By Lukman Otunuga Research Analyst at FXTM
By Lukman Otunuga Research Analyst at FXTM

Dollar running on borrowed time as Fed dangle keys to rate cut

King Dollar’s iron throne will be under threat during the second half of 2019 as expectations intensify over the Federal Reserve embarking on a monetary policy easing cycle.

First Published: e-Forex Magazine 87 / Currency Clips / July 2019

Dollar running on borrowed time as Fed dangle keys to rate cut

King Dollar’s iron throne will be under threat during the second half of 2019 as expectations intensify over the Federal Reserve embarking on a monetary policy easing cycle.

Fed Chair Jerome Powell has already set the ball rolling for the first US interest rate cut in a decade thanks to his firmly dovish remarks during testimony to Congress. With “broad” global weakness clouding the US economic outlook and Powell pledging to “act as appropriate” to preserve an economic expansion defended by trade tensions, a July rate cut seems all but a done deal. Investors who were hoping for June’s US “Goldilocks” jobs report to sway Fed doves were left empty-handed after the central bank head stated that “since the June meeting and even for a period before that, data has continued to disappoint” – ultimately reinforcing probability of a rate cut.

A major question lingering on the mind of many investors is what the Federal Reserve will do after the dubbed “insurance rate cut” in July. The Fed’s actions beyond July will be heavily influenced by US economic fundamentals and most importantly the direction of US-China trade talks. Should the trade truce between the United States and China crumble as talks drag out with no deal in sight, the Fed will have further ammunition to pull the trigger on rate cuts for the second time in H2. There seems to be a sense of tension already in the air after Trump said China was letting the United States down by not buying US farm products. This development could be a warning sign of possible complications to reach an agreement to end a trade war between the world’s two largest economies.

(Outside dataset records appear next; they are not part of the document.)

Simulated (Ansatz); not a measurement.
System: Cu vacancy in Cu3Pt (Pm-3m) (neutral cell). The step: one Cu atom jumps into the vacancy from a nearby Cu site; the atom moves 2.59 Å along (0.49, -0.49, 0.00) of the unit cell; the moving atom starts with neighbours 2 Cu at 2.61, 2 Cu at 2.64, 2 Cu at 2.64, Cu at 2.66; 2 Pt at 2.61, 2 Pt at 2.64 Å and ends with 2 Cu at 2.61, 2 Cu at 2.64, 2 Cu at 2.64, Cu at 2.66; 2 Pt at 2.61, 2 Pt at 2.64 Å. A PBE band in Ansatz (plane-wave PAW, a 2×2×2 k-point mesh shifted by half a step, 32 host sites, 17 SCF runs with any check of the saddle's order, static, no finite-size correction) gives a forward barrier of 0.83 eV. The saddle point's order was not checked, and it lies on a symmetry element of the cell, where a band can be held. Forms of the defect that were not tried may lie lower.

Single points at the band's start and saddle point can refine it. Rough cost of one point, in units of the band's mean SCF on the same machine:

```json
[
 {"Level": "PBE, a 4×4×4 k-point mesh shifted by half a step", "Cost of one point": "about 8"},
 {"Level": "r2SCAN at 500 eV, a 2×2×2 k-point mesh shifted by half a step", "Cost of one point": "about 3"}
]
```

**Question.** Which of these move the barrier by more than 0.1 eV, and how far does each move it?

Although the Greenback is grinding higher against almost every single G10 currency excluding the Canadian Dollar, Japanese Yen and Norwegian Krone year-to-date (YTD) – bulls are clearly running on empty fumes. Most of the fundamental ingredients initially sweetening appetite for the Dollar have expired and this will most likely sour buying sentiment towards the currency moving forward. While the perception that the United States remains in better shape in comparison to everyone else may come to the Dollar’s rescue, this lifeline will be constantly threatened by trade tensions and soft economic fundamentals.

Signs of external risks bruising the US economy during the second half of 2019 will most likely negatively impact the Dollar’s safe haven status. There will be a special focus on the manufacturing industry, retail sales, health of the labour force and most importantly GDP figures. Should the ISM Manufacturing PMI in the US gravitate towards 50.0, retail sales slip from the 0.5% achieved in May and NFP reports dish out negative surprises throughout H2, Dollar weakness is positioned to become the next major market theme.

In regards to the technical picture, the Dollar Index has traded within a wide range since the start of the year with support at 95.20 and resistance found at 98.20. With bears lingering in the vicinity amid rate cut bets, the path of least resistance for the Dollar Index points south. A breakdown below 95.20 should set the ball rolling for a decline towards 94.00, 92.20 and 90.00.